6. Decode the output

YOLOv8n's output is 1×84×8400 (4 box coords + 80 class probs × 8400 anchors). On INT8 models it's INT8 bytes with quantization scale + zero_point. On FP16/FP32 models it's FP32 with box coords normalised to [0, 1] (Ultralytics convention).

Skip Nx for this — the BinaryBackend argmax over {80, 8400} was 1700 ms in our profiling; a pure-BEAM byte loop is 13 ms:

@n_anchors 8400
@n_classes 80
@scale 0.00659          # INT8 quant scale (from the .tflite metadata)
@zero -128              # INT8 zero_point

defp decode_output(:int8, bytes) do
  conf_int8_threshold = trunc(0.25 / @scale) + @zero

  Enum.reduce(0..(@n_anchors - 1), [], fn anchor, acc ->
    {class_id, max_v} = max_class_int8(bytes, anchor, 0, 0, -129)

    if max_v > conf_int8_threshold do
      [build_candidate_int8(bytes, anchor, class_id, max_v) | acc]
    else
      acc
    end
  end)
  |> Enum.sort_by(& &1.confidence, :desc)
  |> Enum.take(20)
  |> nms(0.45)
end

# Scan 80 class bytes for `anchor`. Class probs occupy
# bytes[4*8400 + cls*8400 + anchor] for cls in 0..79.
defp max_class_int8(_bytes, _anchor, @n_classes, max_cls, max_v),
  do: {max_cls, max_v}

defp max_class_int8(bytes, anchor, cls, max_cls, max_v) do
  raw = :binary.at(bytes, 4 * @n_anchors + cls * @n_anchors + anchor)
  v = if raw > 127, do: raw - 256, else: raw  # uint8 -> int8

  if v > max_v do
    max_class_int8(bytes, anchor, cls + 1, cls, v)
  else
    max_class_int8(bytes, anchor, cls + 1, max_cls, max_v)
  end
end

defp build_candidate_int8(bytes, anchor, class_id, max_v) do
  cx = int8_to_f32(:binary.at(bytes, anchor))
  cy = int8_to_f32(:binary.at(bytes, @n_anchors + anchor))
  w  = int8_to_f32(:binary.at(bytes, 2 * @n_anchors + anchor))
  h  = int8_to_f32(:binary.at(bytes, 3 * @n_anchors + anchor))

  %{
    class_id: class_id,
    confidence: int8_to_f32(max_v),
    x1: cx - w / 2, y1: cy - h / 2,
    x2: cx + w / 2, y2: cy + h / 2
  }
end

defp int8_to_f32(b) do
  signed = if b > 127, do: b - 256, else: b
  (signed - @zero) * @scale
end

# Non-max suppression. Already top-20, so the O(N²) loop is cheap.
defp nms([], _), do: []
defp nms([best | rest], iou_th) do
  rest = Enum.reject(rest, &(iou(best, &1) > iou_th))
  [best | nms(rest, iou_th)]
end

defp iou(a, b) do
  ix1 = max(a.x1, b.x1); iy1 = max(a.y1, b.y1)
  ix2 = min(a.x2, b.x2); iy2 = min(a.y2, b.y2)
  inter = max(0, ix2 - ix1) * max(0, iy2 - iy1)
  union = (a.x2 - a.x1) * (a.y2 - a.y1) + (b.x2 - b.x1) * (b.y2 - b.y1) - inter
  if union <= 0, do: 0.0, else: inter / union
end

The FP32 decoder is the same shape but reads 4-byte floats and skips dequantization. Box coords need a × 640 scale because Ultralytics FP32 normalizes them to [0, 1].
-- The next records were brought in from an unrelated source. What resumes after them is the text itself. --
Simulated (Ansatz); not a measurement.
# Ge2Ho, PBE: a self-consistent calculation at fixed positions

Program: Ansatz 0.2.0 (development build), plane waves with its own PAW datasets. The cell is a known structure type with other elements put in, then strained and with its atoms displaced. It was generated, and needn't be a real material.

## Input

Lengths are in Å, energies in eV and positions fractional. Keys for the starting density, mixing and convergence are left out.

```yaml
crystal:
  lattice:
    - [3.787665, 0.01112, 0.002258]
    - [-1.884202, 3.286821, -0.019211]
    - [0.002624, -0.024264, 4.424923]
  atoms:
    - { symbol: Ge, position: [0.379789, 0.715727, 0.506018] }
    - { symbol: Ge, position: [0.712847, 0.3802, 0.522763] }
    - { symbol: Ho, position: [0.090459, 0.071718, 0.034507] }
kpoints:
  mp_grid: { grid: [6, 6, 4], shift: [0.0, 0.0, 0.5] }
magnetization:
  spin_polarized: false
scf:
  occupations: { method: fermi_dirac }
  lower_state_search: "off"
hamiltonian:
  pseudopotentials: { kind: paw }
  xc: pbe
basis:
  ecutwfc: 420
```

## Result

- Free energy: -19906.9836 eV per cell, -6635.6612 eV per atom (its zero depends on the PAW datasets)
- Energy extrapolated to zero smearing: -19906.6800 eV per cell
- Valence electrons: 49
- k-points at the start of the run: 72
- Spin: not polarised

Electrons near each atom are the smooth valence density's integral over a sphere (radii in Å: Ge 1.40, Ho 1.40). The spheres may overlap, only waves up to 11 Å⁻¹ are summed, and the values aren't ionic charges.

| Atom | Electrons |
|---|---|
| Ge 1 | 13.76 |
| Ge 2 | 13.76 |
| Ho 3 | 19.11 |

7. Where the milliseconds go

End-to-end per-frame breakdown on a Moto G Power 5G (best case after warmup):

Stage	Time	What it does
`prepare_input/2` (bgra→int8)	15 ms	BEAM bitstring comprehension over 410k pixels
`NxTfliteMob.call/2`	75-117 ms	TFLite + NNAPI → MediaTek GPU HAL
`decode_output/2` + NMS	13 ms	Pure-BEAM byte scan over 8400×84
Total	~110-150 ms	6-9 FPS sustained

On iPhone SE 3rd gen:

Stage	Time	What it does
`prepare_input/2` (rgb_f32 passthrough)	0 ms	Pass camera bytes straight to the FP16 model
`NxTfliteMob.call/2`	25-40 ms	TFLite + Core ML → Apple Neural Engine
`decode_output/2` + NMS	60-85 ms	Pure-BEAM FP32 decode (slower than INT8 — 4-byte float reads vs 1-byte)
Total	~90-125 ms	8-11 FPS sustained

Notable: the FP32 decoder is the iOS bottleneck. The Apple Neural Engine call itself is 25 ms — the same as the standalone bench. The remaining 60-85 ms is BEAM byte processing of the f32 output tensor. Future optimization: a tiny NIF helper for the float-scan (:binary.at + 4-byte pattern matches are the slow part).

8. Optional Nx interop

If you prefer Nx for the prep/decode (slower but more declarative):

# Input prep via Nx (FP16 path on iOS — no quant math needed)
input =
  camera_rgb_f32_bytes
  |> Nx.from_binary(:f32, backend: Nx.BinaryBackend)
  |> Nx.reshape({1, 640, 640, 3})
  |> Nx.to_binary()

{:ok, [out]} = NxTfliteMob.call(handle, [input])

# Output decode via Nx
out
|> Nx.from_binary(:f32, backend: Nx.BinaryBackend)
|> Nx.reshape({1, 84, 8400})
|> ...  # box decode + NMS

The backend: option is critical — Nx.BinaryBackend is pure Elixir and very slow for million-element ops. Using EMLX.Backend for the Nx side on iOS speeds this up substantially:

input =
  camera_rgb_f32_bytes
  |> Nx.from_binary(:f32, backend: {EMLX.Backend, device: :gpu})
  |> ...

This composes — EMLX.Backend for the Nx-side math, NxTfliteMob for the TFLite-side model call. Two distinct compute paths in the same screen.